Friday, March 31, 2006

LOCAL CHURCH: There is an enemy that attacks from within.

This past summer, in Fort Worth, Paige Patterson, President of Southwestern Baptist Theological Seminary, during the seminary’s fall convocation, suggested pastors may face as much of more opposition from within their congregations as without.
Baptism, Church"The problem I'm talking about is not the lost world. I'm talking about your churches, your deacons, your Sunday School teachers," Patterson said during the semester's initial chapel service.

The opposition is rooted in the failure of many churches to grasp the teachings of the Great Commission in Matthew 28, reflecting a modern trend of separating evangelism and discipleship, which Patterson described as unbiblical. Evangelism, he said, is fundamental to making disciples.
Then, in a comment that appeared to be directed at the mega-barn church-growth movement , Patterson said,
... fulfilling the Great Commission is what makes great churches, noting, "It is not numbers. A great church is marked by its obedience to Christ."
Patterson then went on to exhort the seminarians to understand the connection between between baptism and "The Great Commission" as they relate to the local church. [For more on this, see Sam Waldron's excellent exposition of this connection (PDF file).]
"Baptism is the initiatory rite of the church," he said. "Baptism is the act in which a person identifies himself with Christ the head of the church, and Christ's body, the church itself."

Patterson refuted the modern tendency to perform baptism outside the local church, noting that the ordinances of baptism and the Lord's Supper should not be used in social events, such as weddings. Such practices are akin to identifying with a "bodiless head."

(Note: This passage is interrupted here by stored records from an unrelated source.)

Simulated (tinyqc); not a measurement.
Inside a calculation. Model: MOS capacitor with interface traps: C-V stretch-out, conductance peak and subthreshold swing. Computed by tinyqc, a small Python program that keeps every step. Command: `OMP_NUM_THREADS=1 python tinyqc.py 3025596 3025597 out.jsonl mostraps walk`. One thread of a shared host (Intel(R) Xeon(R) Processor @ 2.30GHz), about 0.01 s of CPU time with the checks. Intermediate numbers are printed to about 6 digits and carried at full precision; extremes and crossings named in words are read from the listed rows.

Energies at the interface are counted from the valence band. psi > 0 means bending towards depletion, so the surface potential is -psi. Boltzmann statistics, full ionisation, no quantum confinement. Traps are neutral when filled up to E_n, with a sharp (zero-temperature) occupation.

"What happens when those kinds of things become prominent is that you begin to cheapen the ordinances," Patterson said, calling the seminarians to hold a serious and balanced view of baptism.
With Resurrection Sunday fast approaching, many churches will be holding public baptisms. It might be well for those who do to examine their motivation and purpose: are they horizontal and toward the world, or vertical and focused on things above?